Skip to content

Snapshot

Snapshot is an immutable snapshot of the state of a delta table (in the deltaLog) at the given version.

Snapshot uses aggregation expressions while computing state (as State).

Snapshot loads the actions (per the DeltaLogFileIndices) and builds a DataFrame.

Creating Instance

Snapshot takes the following to be created:

While being created, Snapshot prints out the following INFO message to the logs and triggers initialization.

Created snapshot [this]

Snapshot is created when:

  • SnapshotManagement is requested for a Snapshot

Initializing

init(): Unit

init validates the protocol and the metadata:

  1. Requests the DeltaLog to assert that the Protocol is protocolRead
  2. Requests the DeltaLog to assertTableFeaturesMatchMetadata (with the Protocol and the Metadata)
  3. Records undefined types (in the Delta protocol) in the schema (of the Metadata)

Maximum Number of Indexed Columns

numIndexedCols: Int

numIndexedCols is the value of dataSkippingNumIndexedCols table property.

Lazy Value

numIndexedCols is a Scala lazy value to guarantee that the code to initialize it is executed once only (when accessed for the first time) and the computed value never changes afterwards.

Learn more in the Scala Language Specification.

numIndexedCols is part of the StatisticsCollection abstraction.

Demo

Computed State

computedState: State
Lazy Value

computedState is a Scala lazy value to guarantee that the code to initialize it is executed once only (when accessed for the first time) and the computed value never changes afterwards.

Learn more in the Scala Language Specification.

computedState takes the current cached set of actions and reads the latest state (executes a state.select(...).first() query) with the aggregations (that are then mapped to a State).

Note

The state.select(...).first() query uses aggregate standard functions (e.g. last, collect_set, sum, count) and so uses groupBy over the whole dataset indirectly.

Details for Query in web UI

computedState asserts that the State to be returned has at least the default protocol and metadata (actions) defined.

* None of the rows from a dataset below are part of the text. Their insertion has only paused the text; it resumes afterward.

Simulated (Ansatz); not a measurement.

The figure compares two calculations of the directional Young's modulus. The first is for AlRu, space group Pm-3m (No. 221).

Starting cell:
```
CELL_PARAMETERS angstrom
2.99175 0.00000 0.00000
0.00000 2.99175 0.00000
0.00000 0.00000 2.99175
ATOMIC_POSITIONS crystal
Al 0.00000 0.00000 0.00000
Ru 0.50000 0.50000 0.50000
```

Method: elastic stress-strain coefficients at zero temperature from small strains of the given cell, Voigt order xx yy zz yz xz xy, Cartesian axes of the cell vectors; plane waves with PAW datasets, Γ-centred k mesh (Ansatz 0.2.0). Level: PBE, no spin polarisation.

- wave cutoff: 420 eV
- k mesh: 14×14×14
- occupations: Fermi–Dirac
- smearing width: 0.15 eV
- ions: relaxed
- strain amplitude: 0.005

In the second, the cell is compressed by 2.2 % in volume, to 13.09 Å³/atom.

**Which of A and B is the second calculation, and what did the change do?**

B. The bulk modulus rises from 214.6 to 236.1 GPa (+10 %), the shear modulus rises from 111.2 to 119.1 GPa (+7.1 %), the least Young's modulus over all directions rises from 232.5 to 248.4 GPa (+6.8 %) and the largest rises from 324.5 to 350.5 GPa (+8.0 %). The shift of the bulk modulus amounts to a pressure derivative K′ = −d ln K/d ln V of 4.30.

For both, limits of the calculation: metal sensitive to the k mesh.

While executing the aggregation query, computedState withStatusCode with the following:

Property Value
statusCode DELTA
defaultMessage Compute snapshot for version: version

Tip

Use event logs for the INFO messages and web UI to monitor execution of the aggregation query with the following job description:

Delta: Compute snapshot for version: [version]

computedState assumes that the protocol and metadata (actions) are defined. computedState throws an IllegalStateException when the actions are not defined and spark.databricks.delta.stateReconstructionValidation.enabled configuration property is enabled.

The [action] of your Delta table couldn't be recovered while Reconstructing
version: [version]. Did you manually delete files in the _delta_log directory?

Note

The state.select(...).first() query uses last with ignoreNulls flag true and so may give no rows for first().

aggregationsToComputeState

aggregationsToComputeState: Map[String, Column]
Alias Aggregation Expression
sizeInBytes coalesce(sum(col("add.size")), lit(0L))
numOfSetTransactions count(col("txn"))
numOfFiles count(col("add"))
numOfRemoves count(col("remove"))
numOfMetadata count(col("metaData"))
numOfProtocol count(col("protocol"))
setTransactions collect_set(col("txn"))
metadata last(col("metaData"), ignoreNulls = true)
protocol last(col("protocol"), ignoreNulls = true)
fileSizeHistogram lit(null).cast(FileSizeHistogram.schema)

Configuration Properties

spark.databricks.delta.snapshotPartitions

Snapshot uses the spark.databricks.delta.snapshotPartitions configuration property for the number of partitions to use for state reconstruction.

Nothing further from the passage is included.